It was a brutal pruning job done at the wrong time of the year but we cut out all the effected limbs and removed all the fruit and treated the tree’s. We will need to treat them again this spring and clean up all under them.
So really this spring we headed out with two goals in mind in regards to pruning the plums.
- To remove suckers, cross over rubbing branches out of the trees, any branches that were growing downward instead of upwards and to open up the middle of the tree’s to encourage a nice open middle of the trees.
- Trim down all but the single or double main shoots into whips as the younger 2 to 3 year old plums are going to be dug up and moved around the yard this year in the great replant.
Here is what we were mainly dealing with in general.
This is a plum in need of spring pruning, that snow is a good 18 to 22 inches high, so there is a good base down there yet.
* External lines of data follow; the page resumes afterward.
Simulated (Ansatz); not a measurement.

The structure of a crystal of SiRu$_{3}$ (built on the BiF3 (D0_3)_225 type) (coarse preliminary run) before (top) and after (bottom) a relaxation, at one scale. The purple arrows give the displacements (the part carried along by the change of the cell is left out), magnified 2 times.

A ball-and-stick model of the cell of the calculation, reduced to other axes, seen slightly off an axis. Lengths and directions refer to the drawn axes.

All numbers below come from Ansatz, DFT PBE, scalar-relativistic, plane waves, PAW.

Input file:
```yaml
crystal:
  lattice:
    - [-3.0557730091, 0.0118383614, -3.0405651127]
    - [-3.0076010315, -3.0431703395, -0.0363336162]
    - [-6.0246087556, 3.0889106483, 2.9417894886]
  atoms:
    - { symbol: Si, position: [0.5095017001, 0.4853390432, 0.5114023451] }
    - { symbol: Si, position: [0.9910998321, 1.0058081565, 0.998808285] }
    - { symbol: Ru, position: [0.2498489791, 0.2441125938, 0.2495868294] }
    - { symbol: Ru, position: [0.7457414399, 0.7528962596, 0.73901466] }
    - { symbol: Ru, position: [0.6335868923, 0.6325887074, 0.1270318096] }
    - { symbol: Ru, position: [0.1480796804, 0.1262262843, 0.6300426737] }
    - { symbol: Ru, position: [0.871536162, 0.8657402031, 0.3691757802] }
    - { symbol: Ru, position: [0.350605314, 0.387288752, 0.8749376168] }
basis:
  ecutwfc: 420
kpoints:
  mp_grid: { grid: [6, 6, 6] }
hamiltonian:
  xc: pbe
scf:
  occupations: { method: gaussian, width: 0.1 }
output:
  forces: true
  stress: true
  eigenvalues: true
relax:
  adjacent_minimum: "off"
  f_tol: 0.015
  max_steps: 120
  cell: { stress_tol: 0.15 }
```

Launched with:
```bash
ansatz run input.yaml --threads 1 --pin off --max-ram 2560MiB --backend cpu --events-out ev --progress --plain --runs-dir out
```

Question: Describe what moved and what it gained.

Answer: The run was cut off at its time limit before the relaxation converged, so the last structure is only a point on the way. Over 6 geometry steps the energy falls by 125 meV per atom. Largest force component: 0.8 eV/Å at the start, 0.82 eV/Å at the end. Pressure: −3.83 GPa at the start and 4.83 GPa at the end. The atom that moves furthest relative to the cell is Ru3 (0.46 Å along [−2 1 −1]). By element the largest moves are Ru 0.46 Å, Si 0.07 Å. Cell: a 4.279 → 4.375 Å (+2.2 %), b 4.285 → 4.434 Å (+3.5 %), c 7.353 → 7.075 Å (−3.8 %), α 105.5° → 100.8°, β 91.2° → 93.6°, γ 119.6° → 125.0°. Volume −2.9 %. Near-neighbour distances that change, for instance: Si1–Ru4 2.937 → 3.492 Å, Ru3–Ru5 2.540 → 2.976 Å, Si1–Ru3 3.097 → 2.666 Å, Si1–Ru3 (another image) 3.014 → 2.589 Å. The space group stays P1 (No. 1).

Here is the same tree with its approx. 1/4th to 1/3rd taken off.. Because we took so much last year, we went pretty easy on the plums this year.
I was checking the plums pretty closely to see where they are at, as they are the very first hard fruit bloomers in the spring and where they are at helps me figure out when to start warming up and releasing my mason bee coons into the permaculture based food hedgerow plants.
I will take photos of them later in the season and link it back though for you!
I’m never quite sure when to prune trees. I know I shouldn’t prune during damp weather. Our spring sprung three weeks ago, so maybe I’m too late.
Ideally you want to prune them before their buds break open but if they really need it this year, you can prune after blooming time.